POLITICS

Democratic Nominee Will Not Be Decided Tonight, Maybe Not Ever

03/28/2008 02:45 am ET | Updated May 25, 2011

We hate to be the ones to suggest that the "Super"-ness of this Tuesday may be exaggerated, but as you probably already know, the Democratic nominee will not be crowned tonight. Also: maybe not ever! Which means the media's diabolical plans for more debates could come to fruition. And all of this is backed up by the most powerful and inscrutable force in the universe: math. Allow Chris Bowers from Open Left to explain:

...quick math shows that after Super Tuesday, only 1,428 pledged delegates will still be available. Now, here is where the problem shows up. According to current polling averages, the largest possible victory for either candidate on Super Tuesday will be Clinton 889 pledged delegates, to 799 pledged delegates for Obama. (In all likelihood, the winning margin will be lower than this, but using these numbers helps emphasize the seriousness of the situation.) As such, the largest possible pledged delegate margin Clinton can have after Super Tuesday is 937 to 862. (While it is possible Obama will lead in pledged delegates after Super Tuesday, it does not currently seem possible for Obama to have a larger lead than 75). That leaves Clinton 1,088 pledged delegates from clinching the nomination, with only 1,428 pledged delegates remaining.

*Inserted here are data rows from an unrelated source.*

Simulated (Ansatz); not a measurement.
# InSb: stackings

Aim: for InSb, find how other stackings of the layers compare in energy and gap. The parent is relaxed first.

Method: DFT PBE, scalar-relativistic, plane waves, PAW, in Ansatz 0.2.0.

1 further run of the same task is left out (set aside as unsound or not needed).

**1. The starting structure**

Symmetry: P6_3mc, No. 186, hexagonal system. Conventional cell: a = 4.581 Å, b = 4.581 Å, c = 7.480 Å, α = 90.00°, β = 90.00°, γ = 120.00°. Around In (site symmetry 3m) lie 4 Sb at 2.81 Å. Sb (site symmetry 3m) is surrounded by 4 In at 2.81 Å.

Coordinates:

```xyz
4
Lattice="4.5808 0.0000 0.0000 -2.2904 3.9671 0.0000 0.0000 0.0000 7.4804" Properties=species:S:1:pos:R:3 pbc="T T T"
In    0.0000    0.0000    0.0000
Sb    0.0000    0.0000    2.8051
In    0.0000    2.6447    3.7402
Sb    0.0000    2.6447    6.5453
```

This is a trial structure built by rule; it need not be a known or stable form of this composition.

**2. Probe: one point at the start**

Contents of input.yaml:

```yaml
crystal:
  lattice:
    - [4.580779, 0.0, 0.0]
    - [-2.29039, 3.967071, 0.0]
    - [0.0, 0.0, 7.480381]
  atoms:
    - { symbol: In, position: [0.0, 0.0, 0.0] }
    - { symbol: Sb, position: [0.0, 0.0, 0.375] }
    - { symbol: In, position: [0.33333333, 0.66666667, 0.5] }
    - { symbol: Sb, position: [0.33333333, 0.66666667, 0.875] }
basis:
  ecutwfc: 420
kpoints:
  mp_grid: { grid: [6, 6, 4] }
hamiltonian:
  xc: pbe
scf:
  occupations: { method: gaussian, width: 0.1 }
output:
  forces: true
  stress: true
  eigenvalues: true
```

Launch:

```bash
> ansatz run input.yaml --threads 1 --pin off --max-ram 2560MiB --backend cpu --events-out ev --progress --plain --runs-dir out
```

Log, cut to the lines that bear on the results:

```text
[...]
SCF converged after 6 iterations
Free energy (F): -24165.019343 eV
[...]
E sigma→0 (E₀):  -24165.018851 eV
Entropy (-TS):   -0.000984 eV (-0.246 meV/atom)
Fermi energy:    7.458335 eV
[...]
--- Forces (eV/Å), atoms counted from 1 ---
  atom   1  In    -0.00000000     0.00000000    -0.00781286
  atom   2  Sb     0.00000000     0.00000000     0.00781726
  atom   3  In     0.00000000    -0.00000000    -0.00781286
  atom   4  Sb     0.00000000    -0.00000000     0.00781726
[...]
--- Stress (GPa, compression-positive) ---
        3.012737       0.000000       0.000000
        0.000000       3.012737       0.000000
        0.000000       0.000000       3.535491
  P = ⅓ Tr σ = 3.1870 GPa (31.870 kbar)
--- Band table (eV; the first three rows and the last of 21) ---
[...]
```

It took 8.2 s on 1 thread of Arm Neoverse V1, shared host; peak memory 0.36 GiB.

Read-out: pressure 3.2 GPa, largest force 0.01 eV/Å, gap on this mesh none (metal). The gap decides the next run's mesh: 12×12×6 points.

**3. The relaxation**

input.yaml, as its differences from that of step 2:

That means Clinton, in this example, would have to pull in 76.2% of the remaining delegates to secure the nomination outright, and with more and more people Knowing Hope and deciding that Yes They Can, that would seem to be a near impossible task.

What does that mean? Well if both candidates fail to secure the necessary number delegates, the nominee will be decided by the superdelegates. And while Clinton currently leads in the superdelegate race, she doesn't currently have enough of them to win the nomination, either, and even those that are currently committed to her could be begged, borrowed, or cajoled to the other camp. And vice versa. So, VOTE ALL YOU WANT, AMERICA, because it probably won't count. By contrast, if we take Candy Crowley at her word when she describes the Obama strategy as one in which he'll attempt to "suck off enough delegates," it looks like this is going to be a good year to be a superdelegate.